Australia strengthens anti-terror surveillance law
Australia's spy agencies and police will be able to bug telephones and read the e-mails and SMS text messages of terror suspects under new laws passed by parliament yesterday. Authorities will have easier access to stored communications, such as...
Australia's spy agencies and police will be able to bug telephones and read the e-mails and SMS text messages of terror suspects under new laws passed by parliament yesterday.
Authorities will have easier access to stored communications, such as e-mail, voice mail and text messages, without the need for a special warrant, while the the range of surveillance devices and offences for which a warrant may be obtained has been expanded.
"This legislation means law enforcement and intelligence agencies remain equipped with the tools they need to hunt down and successfully prosecute people engaged in planning or carrying out a terrorist act," Attorney General Philip Ruddock said when the legislation was introduced to parliament earlier this month.
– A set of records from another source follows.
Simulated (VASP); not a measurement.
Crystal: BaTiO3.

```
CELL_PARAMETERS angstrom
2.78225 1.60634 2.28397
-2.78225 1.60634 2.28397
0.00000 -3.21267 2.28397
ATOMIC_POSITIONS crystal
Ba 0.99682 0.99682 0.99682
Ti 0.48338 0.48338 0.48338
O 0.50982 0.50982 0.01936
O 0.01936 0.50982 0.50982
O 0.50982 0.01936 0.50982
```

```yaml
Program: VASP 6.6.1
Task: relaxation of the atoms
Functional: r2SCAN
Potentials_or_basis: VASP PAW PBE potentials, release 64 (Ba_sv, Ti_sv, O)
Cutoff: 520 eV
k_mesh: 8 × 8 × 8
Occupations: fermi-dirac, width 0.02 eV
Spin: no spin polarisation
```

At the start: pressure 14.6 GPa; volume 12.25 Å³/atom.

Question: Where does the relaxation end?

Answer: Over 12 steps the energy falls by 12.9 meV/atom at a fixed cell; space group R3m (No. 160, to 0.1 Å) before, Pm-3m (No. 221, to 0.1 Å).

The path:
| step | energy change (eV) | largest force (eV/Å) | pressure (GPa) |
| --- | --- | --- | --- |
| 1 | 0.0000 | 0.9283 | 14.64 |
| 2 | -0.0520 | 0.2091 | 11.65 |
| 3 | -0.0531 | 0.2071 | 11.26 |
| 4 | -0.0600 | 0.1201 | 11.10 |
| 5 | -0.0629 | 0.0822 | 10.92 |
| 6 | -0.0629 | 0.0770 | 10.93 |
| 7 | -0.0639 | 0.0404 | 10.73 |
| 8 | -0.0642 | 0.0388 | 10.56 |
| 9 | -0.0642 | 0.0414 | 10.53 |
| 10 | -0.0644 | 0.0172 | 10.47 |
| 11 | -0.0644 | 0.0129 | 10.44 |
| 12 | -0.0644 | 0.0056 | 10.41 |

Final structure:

Australia's conservative government, which was re-elected for a fourth straight term at an October 9 election, has steadily beefed up its counter-terror laws since the September 11, 2001, attacks on the Unites States.
Australia, a US ally that committed troops to the Iraq war, has never suffered a major terror attack on home soil, although 88 Australians were among the 202 killed in nightclub bombings on the Indonesian holiday island Bali on October 12, 2002.
Australia was again targeted when a suicide car bomb exploded outside its embassy in the Indonesian capital Jakarta, killing nine Indonesians, on September 9.